Darren Walker followed a remarkable career trajectory and personal journey to become the president of the Ford Foundation. Born in 1960 in Lafayette, Louisiana, and raised by a single mother in southeast Texas, he was one of the first children in the country to benefit from the Head Start program. He graduated from the University of Texas in 1982 with a B.A. in Government and a B.S. in Speech Communication. He earned a J.D. from the University of Texas School of Law in 1986 and began working at the international law firm Cleary, Gottlieb, Steen & Hamilton. In 1988, he joined Union Bank of Switzerland (UBS) and spent seven years in its capital markets division. In 1995 he left the corporate world and volunteered for a year in a school in Harlem. He went on to become CEO at Abyssinian Development Corporation, a Harlem-based community organization, which created the first public school in New York City built by a community organization.

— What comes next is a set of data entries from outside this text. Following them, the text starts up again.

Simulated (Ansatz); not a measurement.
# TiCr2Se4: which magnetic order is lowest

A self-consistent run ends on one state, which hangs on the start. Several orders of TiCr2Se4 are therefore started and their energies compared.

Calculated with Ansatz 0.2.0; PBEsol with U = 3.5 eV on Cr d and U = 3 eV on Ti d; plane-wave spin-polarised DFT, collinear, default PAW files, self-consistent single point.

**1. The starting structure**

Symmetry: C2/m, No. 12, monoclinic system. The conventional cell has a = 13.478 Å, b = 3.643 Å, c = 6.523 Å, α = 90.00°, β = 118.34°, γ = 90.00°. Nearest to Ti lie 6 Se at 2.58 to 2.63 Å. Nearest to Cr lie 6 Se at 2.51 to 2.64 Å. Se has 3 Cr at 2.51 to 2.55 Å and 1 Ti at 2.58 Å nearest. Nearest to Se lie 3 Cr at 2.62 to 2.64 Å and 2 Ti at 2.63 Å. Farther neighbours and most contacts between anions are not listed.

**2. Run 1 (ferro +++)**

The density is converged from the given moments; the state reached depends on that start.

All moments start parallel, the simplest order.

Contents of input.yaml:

From 2002-2010, Walker was vice president for foundation initiatives at the Rockefeller Foundation; in the wake of Hurricane Katrina he led a recovery program for the Foundation. He joined the Ford Foundation in 2010 as vice president for Education, Creativity and Free Expression, one of the foundation’s three major program areas, and managed the Foundation’s regional programming in four offices in Africa and the Middle East. Walker was named president at the Ford Foundation in 2013. The Foundation has identified inequality as the most pressing issue to which their philanthropic efforts and resources should be directed in the near future. He is a fellow of the Institute of Urban Design, a member of the Council on Foreign Relations, and serves on many boards, including the Arcus Foundation, Rockefeller Philanthropy Advisors, and the New York City Ballet.